1. The problem statement, all variables and given/known data

2. Relevant equations
A=LU, U^-1 * L^-1= A^-1 , U^-1 * L^-1 * U^-1 * L^-1 = A^-2,

3. The attempt at a solution
I used MATLAB and the relations:
U^-1 * L^-1= A^-1 , U^-1 * L^-1 * U^-1 * L^-1 = A^-2,
to find a solution

I found U^-1*L^-1 , let =B

Then, found B^2 and took the inverse of B to get A^-2.

B=A^-1

C=inv(B^2)

so we have B*x+C*y= [2;5;10]

My question is: is there an easier way to do this? We are supposed to do this problem by hand. This would have taken a good amount fo effort to find so many inverse matrices.

Any input is appreciated!

Thank you!

2. Mar 6, 2015

### Staff: Mentor

L and U are triangular matrices, so I don't think it would have been all that hard to compute their inverses by hand, especially since they're only 3 x 3. Also, once you have A-1, just multiply it by itself to get (A-1)2. You don't have to do the product of four matrices you show.

3. Mar 6, 2015

### SammyS

Staff Emeritus
When you found matrices, B and C, that violated your instruction which was that you should not form A-1 and A-2 explicitly.

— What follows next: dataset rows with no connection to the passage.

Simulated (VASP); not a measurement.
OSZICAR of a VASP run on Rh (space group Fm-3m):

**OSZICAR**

Simply find L-1 and U-1 and use those. They are easy to find by hand.

4. Mar 6, 2015

### HallsofIvy

As you say, since A= LU, $A^{-1}= L^{-1}U^{-1}$ and $A^{-2}= L^{-1}U^{-1}L^{-1}U^{-1}$ so the first thing I would do is find $L^{-1}$ and $U^{-1}$. Since L and U are triangular, that should be easy to do "by hand".

(Well, that was three answer in quick succession- and we are all saying the same thing.)

5. Mar 7, 2015

### Ray Vickson

You can do it by solving equations with $A$ on the left, which is doable easily from the LU decomposition. You want to compute $v+w$, where $v = A^{-1} x$ and $w = A^{-2} y$. We can get $v$ as the solution of the system $A v = x$ and we can get $w$ as the solution of $A^2 w = y$, and this, in turn, can be obtained from the systems $A w_0 = y$, $A w = w_0$.

I don't know if this is what the questioner really wants.